Saturday, July 3, 2021

We Play Ourselves (book)

Pengo's 2021 Summer Book Club

There are far too many plays about plays, and I should know. I have written a few. Plays about plays satisfy playmakers and play-attenders. Movies about plays are usually weird. See Birdman or Cradle Will Rock.

There are also TV shows about plays. Okay, there's only one TV show about plays.

But then there are novels about plays. And those, as long as they do not include William Shakespeare as a character, can be transcendent. I believe it is because while theater is about showing, and not telling, just showing stories about plays in plays or other visual mediums doesn't succeed at taking theater further than it already goes.

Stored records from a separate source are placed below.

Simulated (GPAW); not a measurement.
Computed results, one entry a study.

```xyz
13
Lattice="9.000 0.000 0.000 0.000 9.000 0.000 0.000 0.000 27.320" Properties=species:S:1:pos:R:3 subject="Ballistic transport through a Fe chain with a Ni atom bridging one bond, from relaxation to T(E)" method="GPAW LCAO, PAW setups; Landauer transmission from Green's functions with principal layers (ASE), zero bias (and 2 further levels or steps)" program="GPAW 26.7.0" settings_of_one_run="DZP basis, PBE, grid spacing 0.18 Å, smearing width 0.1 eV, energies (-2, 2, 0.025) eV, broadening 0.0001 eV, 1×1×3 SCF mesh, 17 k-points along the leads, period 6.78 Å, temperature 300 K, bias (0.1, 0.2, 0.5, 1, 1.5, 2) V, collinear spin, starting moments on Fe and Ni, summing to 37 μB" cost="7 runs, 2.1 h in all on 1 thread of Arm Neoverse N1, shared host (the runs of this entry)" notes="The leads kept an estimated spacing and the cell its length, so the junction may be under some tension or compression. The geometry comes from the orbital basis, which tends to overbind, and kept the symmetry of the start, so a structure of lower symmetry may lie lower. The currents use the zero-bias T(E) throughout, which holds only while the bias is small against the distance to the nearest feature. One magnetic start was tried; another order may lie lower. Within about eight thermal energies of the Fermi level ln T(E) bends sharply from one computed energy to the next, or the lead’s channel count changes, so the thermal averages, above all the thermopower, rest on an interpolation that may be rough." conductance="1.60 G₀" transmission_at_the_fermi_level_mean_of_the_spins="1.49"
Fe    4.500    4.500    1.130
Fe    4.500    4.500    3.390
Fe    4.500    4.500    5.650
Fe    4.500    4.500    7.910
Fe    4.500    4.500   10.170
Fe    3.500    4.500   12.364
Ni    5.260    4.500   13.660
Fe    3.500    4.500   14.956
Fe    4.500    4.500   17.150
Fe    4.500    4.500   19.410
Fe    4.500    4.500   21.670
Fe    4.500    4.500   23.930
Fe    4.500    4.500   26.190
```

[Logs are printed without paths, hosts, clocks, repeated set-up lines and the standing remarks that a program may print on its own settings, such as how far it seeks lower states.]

Writing about, telling it, telling how it happens, how it feels, is the only true way to describe it to someone who doesn't know. When it's put on the page, the totally bizarre art form that is live theater performance becomes explicable, if no less odd.

I'm thinking of Station Eleven or The Cabinet of Edgar Allen Poe or even Interview With the Vampire. Earlier this year playwright Jen Silverman published the novel We Play Ourselves, about the after-shock of a certain Off-Broadway opening night. I tore through it in less than a week.

What Silverman describes so perfectly is all the ugly parts about being an artist. The creative process can be messy, especially in theater which is by necessity collaborative. You have a drive to create, but also need to compromise, and then there is the deep, dark part of you that wants your work to be accepted.

I have never read a better description of receiving a devastating review for your new play than when the author writes, “You keep thinking you should be fine, because there was a moment very recently in which you had been fine, so why aren’t you still?“

This is also how you could describe a broken heart.

Last night, having finished the novel just before bed, I dreamed I was running a marathon. This is not in and of itself unusual, because that is a thing I do. But this was no ordinary race. The route led me up mountains and across giant misshapen stone sculptures. It should have been a difficult trek, but I was doing very well, fleet of foot and remarkably agile.

I was also, I was informed, in the lead! In a marathon? Amazing! There was, however, a blonde man following close behind me, and so it was no longer enough to run. I had to maintain my lead.

Then there was a place where the stone beneath my feet broke through and I fell, maybe fifteen or twenty feet, straight down. I feared I might break a leg, or damage the bones in my feet. But I landed soft, cushioned by the springy bending of my amazing knees. I was okay! But I had been overtaken by the blonde runner.

When I got out from under this giant stone mountain, I found myself in a middle school library, one that was very crowded. I didn’t know which was to turn or how to get out. It was clear the blonde man had made it through, but I could not. There was a conveyor belt for books, but I could not fit onto them. I could not make my way through the library. I was increasingly distressed as I ran through stacks and time passed and I was stuck in this labyrinthine building.

Eventually, a fun size candy bar appeared in my pocket and it read “Congratulations!” on the label but it wasn’t for me. Rather, it was an announcement that the blonde man had crossed the finish line, and I felt defeated.

At first, I had just been running. And I loved the race, the hills, the obstacles. I was unafraid and feeling good, just running. But once I heard I was in the lead, winning became important. I lost the joy of doing what I loved, and so I lost everything. 

“Choose your art,” a director warns the playwright protagonist of We Play Ourselves. “Practice your art, always, always choose your art over and above anything else.” Approval, acceptance, acclaim, success, riches, love. These can be happy side-effects of doing the work, whatever work that is. But they can never take the place in your heart for the work itelf.